I decided to do some natural language processing with RSS feeds. RSS (Really Simple Syndication) feeds are a way for websites to distribute their content in a standardized format, which can be consumed and displayed by various devices, applications, or services. RSS feeds are primarily used by news websites, blogs, and other online publishers to syndicate their content to readers in an easily digestible format. For example, we can obtain a url for content on borderline personality disorder, and we can easily use this url in a feedparser in python, in order to obtain summaries of multiple articles. The url that I chose for the RSS feeds is below:
https://www.sciencedaily.com/rss/mind_brain/borderline_personality_disorder.xml
The feedparser is a popular python library designed to parse RSS and Atom feeds, which are both XML-based formats for distributing website content updates. With feedparser, you can easily consume content from websites and process the structured information they provide. By using the feedparser, we can read the feed.json file from the url and obtain titles and summaries of all the articles contained there. Examples from the .json file:
{‘title’: “Adolescents’ personalities and coping habits affect social behaviors”,
‘summary’: “A new study by a human development expert describes how adolescents’ developing personalities and coping habits affect their behaviors toward others.”},
{‘title’: ‘Teenage mind: First time evidence links over interpretation of social situations to personality disorder’,
‘summary’: ‘Researchers have became interested in the way people think, how they organize thoughts, execute a decision, then determine whether a decision is good or bad.’},
{‘title’: ‘Quitting smoking enhances personality change’,
‘summary’: ‘Researchers have found evidence that shows those who quit smoking show improvements in their overall personality.’},
{‘title’: ‘Personality plays role in body weight: Impulsivity strongest predictor of obesity’,
‘summary’: ‘People with personality traits of high neuroticism and low conscientiousness are likely to go through cycles of gaining and losing weight throughout their lives, according to an examination of 50 years of data. Impulsivity was the strongest predictor of who would be overweight, the researchers found.’}
The summaries were aggregated into a single string and then the text was preprocessed. Preprocessing included converting the text to lowercase, tokenizing the content, and removing English stopwords. The preprocessed content was then divided into individual sentences using a period (‘.’) as the delimiter. I then set up a TfidfVectorizer to focus on trigrams (three-word sequences). This means that I am considering sequences of three words to be meaningful units for our analysis. The max_df argument was set at 0.85. Trigrams that appeared in more than 85% of the sentences were ignored, as they might be too common to be informative.

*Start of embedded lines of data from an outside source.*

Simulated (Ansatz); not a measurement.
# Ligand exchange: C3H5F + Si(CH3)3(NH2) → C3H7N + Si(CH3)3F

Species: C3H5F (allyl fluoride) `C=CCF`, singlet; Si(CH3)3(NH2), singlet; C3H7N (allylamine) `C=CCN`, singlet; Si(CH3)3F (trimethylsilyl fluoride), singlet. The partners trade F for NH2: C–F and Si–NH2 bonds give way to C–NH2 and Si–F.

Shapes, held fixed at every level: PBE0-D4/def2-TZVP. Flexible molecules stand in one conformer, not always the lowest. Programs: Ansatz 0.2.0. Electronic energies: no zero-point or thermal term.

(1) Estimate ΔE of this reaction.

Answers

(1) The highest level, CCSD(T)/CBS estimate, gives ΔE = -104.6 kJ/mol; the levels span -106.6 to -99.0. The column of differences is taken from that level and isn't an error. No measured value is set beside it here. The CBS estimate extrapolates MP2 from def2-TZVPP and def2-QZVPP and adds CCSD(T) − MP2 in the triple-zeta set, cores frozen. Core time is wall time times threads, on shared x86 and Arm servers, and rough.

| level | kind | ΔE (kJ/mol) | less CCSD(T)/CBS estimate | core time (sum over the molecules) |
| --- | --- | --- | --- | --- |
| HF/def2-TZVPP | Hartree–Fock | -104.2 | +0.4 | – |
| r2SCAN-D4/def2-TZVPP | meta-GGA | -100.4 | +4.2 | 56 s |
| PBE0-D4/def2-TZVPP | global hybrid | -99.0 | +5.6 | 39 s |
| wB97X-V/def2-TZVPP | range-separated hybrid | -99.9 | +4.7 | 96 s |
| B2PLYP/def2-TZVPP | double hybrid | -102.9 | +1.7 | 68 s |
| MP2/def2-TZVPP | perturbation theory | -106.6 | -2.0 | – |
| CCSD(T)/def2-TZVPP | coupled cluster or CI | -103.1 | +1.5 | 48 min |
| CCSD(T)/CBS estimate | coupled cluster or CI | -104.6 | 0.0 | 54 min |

For each trigram, I computed its average tf-idf score across all sentences. The TF-IDF (Term Frequency-Inverse Document Frequency) score represents the importance of a term within a document relative to its frequency across multiple documents. Trigrams were then ranked based on their average TF-IDF scores in descending order. Based on a predefined percentage (in this case, 1%), I selected the top trigrams to be excluded from our word cloud. The idea is to focus on terms that are significant but not too common. For the word cloud generation, I first created a dictionary that maps trigrams to their respective average TF-IDF scores. I specifically focused on trigrams outside the top 1% identified earlier. From this list, I selected 15 trigrams with the highest scores to be displayed prominently in our word cloud.